Black Forest Writing Seminars 2018
Adrianne Kalfopoulou is a poet, essayist, and scholar. She lives and teaches in Athens, Greece where she is currently the Writing Program Director at Deree College. She is also part of the faculty in the low residency Mile-High MFA program at Regis University. She has taught in the Masters Program of the English Department at the University of Freiburg, and is on the faculty of the summer Black Forest Writing Seminars where she teaches nonfiction and poetry workshops. She has taught writing workshops at the University of Edinburgh, in the Graduate Writing Program at New York University, and the Aegean Arts Circle on the island of Andros. Her scholarly work has focused on 19th and 20th century American literature, particularly the contributions of Nathaniel Hawthorne, Margaret Fuller, Toni Morrison and Marilynne Robinson. She is currently at work on a monograph that explores Ralph Waldo Emerson’s influence on Sylvia Plath's poems.
Her publications include two poetry collections, Wild Greens and Passion Maps, from Red Hen Press and scholarly work on Sylvia Plath in Women’s Studies and Plath Profiles. An essay collection, Ruin, Essays in Exilic Living was published in 2014; one of the essays from Ruin was a “Notable Essay of the Year” in Best American Essays (here’s a preview). Samples of her work can be read at: www.adriannekalfopoulou.com. A review of her book Ruin: Essays in Exile Living can be found here.
Deborah Reed is the author of the forthcoming novel, Olivay, to be published July 7th, 2015. Her most recent novel, Things We Set On Fire, sold over 100,000 copies in the first six months. Her novel, Carry Yourself Back to Me, was a Best Book of 2011 Amazon Editors’ Pick. She wrote the bestselling thriller, A Small Fortune and its sequel, Fortune’s Deadly Descent, under her pen name, Audrey Braun. All of her novels have been translated or are forthcoming in German. Her nonfiction has appeared or is forthcoming in publications such as Poets & Writers, and the Literarian. Deborah holds a Masters in Fine Arts in Creative Writing (fiction) and teaches at UCLA’s Extension Writing Program. She is also co-director of the Black Forest Writing Seminars at the University of Freiburg in Germany. She lives in Manzanita, Oregon. www.deborahreed.me
Praise for Things We Set on Fire:
“What a finely made, complex, and wholly engrossing novel this is. The people who inhabit Things We Set on Fire seem to be squeezed into some catastrophic critical mass, like the Big Bang in reverse, and yet the prose is completely under control, precise and lucid, sometimes electric with nuance, sometimes strangely musical, and always convincing. The moral pressures on these characters become almost unbearable, yet the radiance of grace and pardon and understanding shines on. Reed has given us a beautiful book.”

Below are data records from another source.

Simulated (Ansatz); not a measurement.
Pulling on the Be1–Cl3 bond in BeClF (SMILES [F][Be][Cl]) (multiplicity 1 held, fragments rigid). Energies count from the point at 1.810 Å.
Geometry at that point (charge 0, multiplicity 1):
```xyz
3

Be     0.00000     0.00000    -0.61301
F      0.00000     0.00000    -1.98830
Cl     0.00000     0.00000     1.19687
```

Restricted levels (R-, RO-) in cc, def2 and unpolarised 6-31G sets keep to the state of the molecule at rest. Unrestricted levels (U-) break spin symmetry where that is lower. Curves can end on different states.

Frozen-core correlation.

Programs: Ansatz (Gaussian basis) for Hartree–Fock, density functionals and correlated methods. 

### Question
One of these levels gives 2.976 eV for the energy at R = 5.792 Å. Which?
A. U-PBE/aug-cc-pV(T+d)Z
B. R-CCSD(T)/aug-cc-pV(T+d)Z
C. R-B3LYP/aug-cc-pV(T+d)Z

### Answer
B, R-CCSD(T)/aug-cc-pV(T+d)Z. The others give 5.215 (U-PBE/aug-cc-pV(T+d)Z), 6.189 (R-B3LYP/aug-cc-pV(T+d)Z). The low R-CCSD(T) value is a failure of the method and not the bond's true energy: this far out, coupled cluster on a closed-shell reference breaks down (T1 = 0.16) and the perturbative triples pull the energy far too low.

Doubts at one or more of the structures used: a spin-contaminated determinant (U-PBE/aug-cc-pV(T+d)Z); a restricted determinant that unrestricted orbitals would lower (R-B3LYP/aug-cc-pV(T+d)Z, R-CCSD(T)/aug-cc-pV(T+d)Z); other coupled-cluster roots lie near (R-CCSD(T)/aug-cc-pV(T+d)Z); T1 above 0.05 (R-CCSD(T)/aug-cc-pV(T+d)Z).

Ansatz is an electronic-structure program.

-Tim O’ Brien, author of The Things They Carried, and winner of the National Book Award
Click here to read an interview Deborah did for Vice Magazine
Director of Black Forest Writing Seminars
Sieglinde Lemke is the author of the upcoming book Poverty, Inequality, and Precarity in Contemporary American Culture (Palgrave, 2016), Vernacular Matters in American Literature (Palgrave, 2009) and Primitivist Modernism: Black Culture and the Origins of Transatlantic Modernism (Oxford UP, 1998). She studied at the University of Konstanz and at UC Berkeley and was a guest professor at Harvard. After teaching at the John F. Kennedy Institute at the Free University in Berlin for 15 years, she took up her current position in the English Department at the Albert-Ludwigs University, Freiburg where she also initiated The Black Forest Writing Seminars.